How Visual Studio 2012 Avoids Prompts for Source

Heath Stewart

Requiring source packages during installation, repairs, and even uninstall are common occurrences for some customers. The core issue is that Windows Installer needs the source location of the package and its files to install – and can’t find them automatically – when attempting to restore the machine to the state it should be in (according to that package and any patches applied to it).

When the WiX community was developing Burn – the chainer that is part of the toolset in v3.6 – we knew this was a common problem for any Windows Installer-based deployment. So we implemented package caching which copies all installed packages to a fixed location depending on whether a package is installing for all users (per-machine) or just the current user (per-user).
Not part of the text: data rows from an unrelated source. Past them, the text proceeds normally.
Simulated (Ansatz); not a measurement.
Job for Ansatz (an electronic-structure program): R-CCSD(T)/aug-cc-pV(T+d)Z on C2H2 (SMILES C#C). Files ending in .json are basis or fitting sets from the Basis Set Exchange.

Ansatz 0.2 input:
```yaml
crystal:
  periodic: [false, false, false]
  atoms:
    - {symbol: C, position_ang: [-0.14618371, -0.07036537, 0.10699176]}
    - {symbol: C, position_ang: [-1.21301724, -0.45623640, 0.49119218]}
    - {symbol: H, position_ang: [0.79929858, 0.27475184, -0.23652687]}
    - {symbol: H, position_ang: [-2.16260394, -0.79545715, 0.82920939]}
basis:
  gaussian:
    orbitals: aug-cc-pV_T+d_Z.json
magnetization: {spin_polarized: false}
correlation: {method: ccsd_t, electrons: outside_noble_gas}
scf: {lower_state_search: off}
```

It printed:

Setup developers can opt in or out of package caching, but because we know customers have had problems with prompts for source we decided that the Visual Studio 2012 family of products will cache packages.

User Experience

After packages are downloaded and verified, or when they have been verified on media, they are copied to the local hard drive. For packages installed per-machine, this is a secure location and is actually the location from which the installation occurs.

When repairing, modifying, or uninstalling a product or when installing or uninstalling a patch, if source media is required the package cache is used automatically and most users will never see a prompt. Only if the package cache is missing or incomplete will Visual Studio setup will prompt to download (if connected) or locate media as shown in the screenshot below.

Visual Studio 2012 Prompt for Source

Users who have installed from media even get the option to download (if connected). So while very few customers should ever see this dialog, we wanted to make sure the experience was easy.

Even though we will prompt to download packages to the cache if missing, we recommend users do not remove the package cache. Not only is the cached used by any other products that are installed with Burn and may not provide the same download experience, there are scenarios when Windows Installer may require source that we cannot handle because our code is not running.

Impact to Drive Space

The design to avoid this all too common problem does have an impact to drive space. For per-machine installs like Visual Studio 2012, packages are copied under %ProgramData% which is, by default, on the system drive. This is one of several reasons that VS2012 requires space on the system drive even if you install VS2012 to another drive.

From customer data we know that:

  • Over 97% of customers have plenty of space on their system drives to install all of our largest product, Visual Studio 2012 Ultimate, entirely on the system drive.

  • Over 99% have sufficient space on their system drives to install other products like Visual Studio 2012 Express for Windows 8 entirely on their system drives.

  • Nearly 100% of customers have sufficient space on their system drives to install Visual Studio 2012 to another drive even though some space will be consumed on the system drives.

In general, we do not recommend "system partitions". We understand developers may like to keep source, binaries, and even tools on a separate drive – it’s a common setup – but the system drive should never be so constrained that updates – even to the operating system – cannot be installed. Many common locations default to the system drive and some of those cannot be changed. Give your system partition plenty of space.